Posted by Serin-Delaunay, Jun 7, 2017 at 3:10 pm
Currently reviewing the PR on Github. Found this:
Posted by Serin-Delaunay, Jun 5, 2017 at 2:16 pm
fejoa wrote
The change really is just a bit of a quirk. Is it really worth donning a crappy tin helmet just to evade ESP when you could be using ESP and wearing a more powerful helmet to help you find your enemies and kill them instead? I haven't tested whether it improves one's chances against battle mages etc, but it doesn't prevent you being infraseen, so I think a hapless, tin-helmet-wearing player would still get bombed by the corporation in the end.

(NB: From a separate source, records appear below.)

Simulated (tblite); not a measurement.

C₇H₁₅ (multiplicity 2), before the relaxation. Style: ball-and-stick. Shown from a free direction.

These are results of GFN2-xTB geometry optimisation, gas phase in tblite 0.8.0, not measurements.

Is it really worth adding a whole material property/game rule just to let creatures evade ESP when you could add an item that does the same thing in a way that's more consistent with the existing game rules?
Does the BlockESP flag prevent creatures from using ESP, or just being detected? Why?
About 1 in every 41 plain helmets are tin (no other headgear is generated as tin), and by the time the player has high enough INT to use ESP reliably almost every humanoid NPC will reject tin helmets because there are better options strewn around the dungeon floor. Will players ever fail to detect a threatening NPC because they found a tin helmet?
Does this change add more depth or more complexity?